I saw this show last year and it was so wonderful! Just a joy to be surrounded by art so raw and free. And the skill level and point of view of those who clearly have a calling stood out. Here is an interesting interaction I had as I was placing ribbons for the 12th graders. A woman came in who was a retired grade school art teacher. She was talking with the receptionist in the room that housed the upper grades artwork. There were two great pieces that frankly, I had a very hard time choosing between. If there could have been a tie, this would have been the two. One had exquisite execution – lovely draftsmanship. The other had a marvelous story telling essence, and a unique point of view. I knew the obvious choice for this was the technically masterful one, but I came back again and again to the other one. Why? Because it was handled with a sense of abandon and confidence that drew me to it over and again. I knew there was more to come from this young artist beyond the mastery of technique. That was when I heard the art teacher say, ” You mean that other one won first prize?” Clearly she was not only horrified by my choice, but then said, “Is that a CIGARETTE in his mouth?!” Apparently this disqualified the fine work in her eyes. She simply could not get past this part of the subject matter to see the other truly fine qualities and unique style this young artist brought to his work. I admired his nerve, his studied look at all aspects of the composition and color handling. She could not get past the cigarette. I tried to explain why I felt it had the edge, but she was not convinced and it showed on her face. I’ve had that art teacher before. In fact I had one in high school that used to routinely lock me out of her class. We were like oil and water. She even told me I would never make it as an artist.

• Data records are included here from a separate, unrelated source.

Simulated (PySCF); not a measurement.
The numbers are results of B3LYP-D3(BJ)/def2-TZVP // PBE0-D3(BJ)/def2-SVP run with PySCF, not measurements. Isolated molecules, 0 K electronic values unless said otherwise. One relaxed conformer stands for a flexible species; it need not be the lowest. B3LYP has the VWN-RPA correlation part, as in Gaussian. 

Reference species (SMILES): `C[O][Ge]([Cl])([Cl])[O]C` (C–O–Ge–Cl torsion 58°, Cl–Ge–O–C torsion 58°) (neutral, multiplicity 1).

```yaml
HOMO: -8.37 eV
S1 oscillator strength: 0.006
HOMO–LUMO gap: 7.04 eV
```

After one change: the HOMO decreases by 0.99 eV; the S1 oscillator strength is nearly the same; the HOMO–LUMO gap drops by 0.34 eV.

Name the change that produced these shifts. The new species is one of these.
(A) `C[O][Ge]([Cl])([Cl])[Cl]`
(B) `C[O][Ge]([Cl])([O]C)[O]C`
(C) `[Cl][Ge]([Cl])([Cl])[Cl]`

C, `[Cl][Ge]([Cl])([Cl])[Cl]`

It’s so important to remember not to crush a young artists’ spirit when they put themselves out there for all the world to see. The cigarette is nothing. The nerve to use it in his work because he felt strongly it was part of the story is what was important. It was bold and brave and he deserved to be rewarded for the energy it took to tell his story.One that went well beyond technique. That ‘art teacher’ felt it was trash based on her narrow view of subject matter which was a tiny part of the larger work. You know how this is going to end now, right?


(FEATURED IMAGE – painting by Grace Ann Alvord 5 years old, my granddaughter !)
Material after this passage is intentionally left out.